RPG (Matthew J. Constantine): Way back in the 80s when I was a wee lad and just getting into tabletop RPGs, I used to see Space 1889 on the shelf at a local game store and I thought it looked pretty cool. Somewhere around there, my father picked up a copy, and I used to thumb through it a bunch.  There was something in the setting that really hit a lot of my buttons. I was an Edgar Rice Burroughs, H.G. Wells, and Jules Verne fan, so that was probably enough. But the setting had something that drew me in.

Comic Books (ICV2): Marvel Comics announced Conan the Barbarian: Coming of Conan, the first volume of collected Conan books restored for The Original Marvel Years Epic Collection, for release into trade in June 2020. Conan’s adventures would become legend, but before he became king, he was Conan the Barbarian. In this new trade paperback, Roy Thomas and Barry Windsor-Smith bring Robert E. Howard’s barbarian to four-color life, and have restored the art to match the epic majesty of their original editions.

Cinema (Amatopia): So this Birds of Prey movie didn’t do so hot. The usual suspects are blaming misogyny among the movie-going public. The other usual suspects are blaming a marketing campaign that specifically told men that this movie was not for them. Now, both are apocryphal, as I have not found men telling other men not to see this movie because it features women, and I have also not found people involved with the making of the movie telling men “This movie is not for you.”

Tolkien (Sacnoth’s Scriptorium): we now know that Tolkien was nominated for the Nobel Prize in Literature at least three times: in 1961, when he was nominated by C. S. Lewis. in 1967, when his name appeared on the (alphabetical) long list as #58 of 70 nominees. In 1969, when he was #90 on the long list of 103 names. So far as I know he did not make the short list any of these times.
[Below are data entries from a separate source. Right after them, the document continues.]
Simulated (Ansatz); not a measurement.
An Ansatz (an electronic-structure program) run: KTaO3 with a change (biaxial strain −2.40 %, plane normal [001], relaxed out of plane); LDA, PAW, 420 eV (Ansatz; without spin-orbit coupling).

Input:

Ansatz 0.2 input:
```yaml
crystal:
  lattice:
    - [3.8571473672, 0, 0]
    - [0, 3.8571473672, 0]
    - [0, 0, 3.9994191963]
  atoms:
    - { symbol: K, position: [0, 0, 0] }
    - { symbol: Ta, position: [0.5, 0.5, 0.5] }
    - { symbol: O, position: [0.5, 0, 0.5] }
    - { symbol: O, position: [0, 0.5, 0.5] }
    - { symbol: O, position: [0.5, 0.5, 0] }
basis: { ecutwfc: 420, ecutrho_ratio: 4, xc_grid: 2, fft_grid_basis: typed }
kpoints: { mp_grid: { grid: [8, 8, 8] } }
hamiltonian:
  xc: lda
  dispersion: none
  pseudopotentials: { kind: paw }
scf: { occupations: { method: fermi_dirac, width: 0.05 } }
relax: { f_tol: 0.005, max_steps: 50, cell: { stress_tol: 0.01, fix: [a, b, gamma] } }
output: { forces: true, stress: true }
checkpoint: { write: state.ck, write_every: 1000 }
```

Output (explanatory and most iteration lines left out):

Weird Fiction & Appendix N (Goodman Games): Without August Derleth (1909-1971), you probably wouldn’t have that Cthulhu bumper sticker on your car, that Cthulhu for President poster, and certainly not that Plushie Cthulhu you have staring down at you from your geek-memorabilia shelf.  Not that Cthulhu would not exist, but he (it?) would be just one more forgotten character in a series of stories by an author unknown except to the most ardent of horror literati. Howard Philip Lovecraft’s greatest creation and most if not all of his fiction would have passed into obscurity if not for August Derleth’s founding of Arkham House publishing.

Fiction (DMR Books): These are stories of Jean Ray, who was known as “The Belgian Poe.” Other writers he was similar to are H. P. Lovecraft, William Hope Hodgson, and Guy de Maussapant. I first read Ray’s fiction in the doorstopper anthology The Weird by Jeff and Anne VanderMeer which reprinted his stories “The Mainz Psalter” and “The Shadowy Street.” Reading these stories, I felt like I did when I first read Lovecraft. They were tales of cosmic horror of immense power and imagination. I decided I would seek out more of his fiction.

RPG (Black Gate): For twenty years, the folks at Privateer Press have been creating games, primarily set in their Iron Kingdoms steampunk fantasy setting. They began with a series of RPG volumes, including an award-winning trilogy of adventures from 2001. These adventures, later collected into The Witchfire Trilogy, was built on the D20 System from Dungeons and Dragons 3E. Then Privateer Press really came into their own with the introduction of the Warmachine miniature wargame, focusing on armies that control massive metallic warjacks, one of the iconic creatures from their Iron Kingdoms setting.

T.V. (Dark Worlds Quarterly): When I was in graduate school, one of my

favorite television shows was Highlander.  I’d seen the first and second movies, and while I’d enjoyed them, it was the TV show that really captured my imagination and made me think about immortals and immortality. A movie is limited to approximately two hours. By contrast, a weekly show has a lot more time to develop characters, backstory, plots and subplots, and story-arcs that can last for months or even years.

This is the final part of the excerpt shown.